The role of quantum measurements in physical processes and protocols

TL;DR

This paper clarifies the fundamental and practical roles of quantum measurements in physical processes, emphasizing their equivalence to unitary dynamics and the importance of distinguishing theoretical and experimental aspects.

Contribution

It provides a pedagogical analysis of when measurements are physically special in quantum processes, highlighting distinctions between fundamental, physical, and practical differences.

Findings

Measurements can be simulated by unitary processes.

Measurements are not outside quantum mechanics.

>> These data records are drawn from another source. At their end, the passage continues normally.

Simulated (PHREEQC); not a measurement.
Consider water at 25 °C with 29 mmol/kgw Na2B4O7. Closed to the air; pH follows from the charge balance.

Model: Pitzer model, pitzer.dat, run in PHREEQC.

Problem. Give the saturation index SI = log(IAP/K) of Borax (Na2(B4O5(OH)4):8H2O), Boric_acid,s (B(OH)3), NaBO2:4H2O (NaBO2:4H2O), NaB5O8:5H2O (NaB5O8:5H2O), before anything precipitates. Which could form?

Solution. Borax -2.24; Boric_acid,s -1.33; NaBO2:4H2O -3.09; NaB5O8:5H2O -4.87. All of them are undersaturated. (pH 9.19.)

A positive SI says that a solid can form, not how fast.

Practical constraints influence measurement-based quantum computing.

Abstract

In this mainly pedagogical article, we discuss under what circumstances measurements play a special role in quantum processes. In particular we discuss the following facts which appear to be a common area of confusion: i) from a fundamental point of view measurements play no special role whatsoever: all dynamics that can be generated by measurements can be generated by unitary processes (for which post-selection is no exception), ii) from a purely physical point of view, measurements are not "outside" of quantum mechanics, iii) the only difference between the abilities of measurement-based protocols and unitary circuits for quantum computing comes from practical (technology dependent) constraints. We emphasize the importance of distinguishing between differences that are i) fundamental but without physical import, ii) fundamental and possess physical import, iii) are not fundamental but have practical import. We also emphasize the importance of separating theoretical and experimental elements of measurement, primarily projection and amplification, which are physically very different. Note that since we are concerned with facts regarding physical processes, this article has little if anything to do with interpretations of quantum mechanics.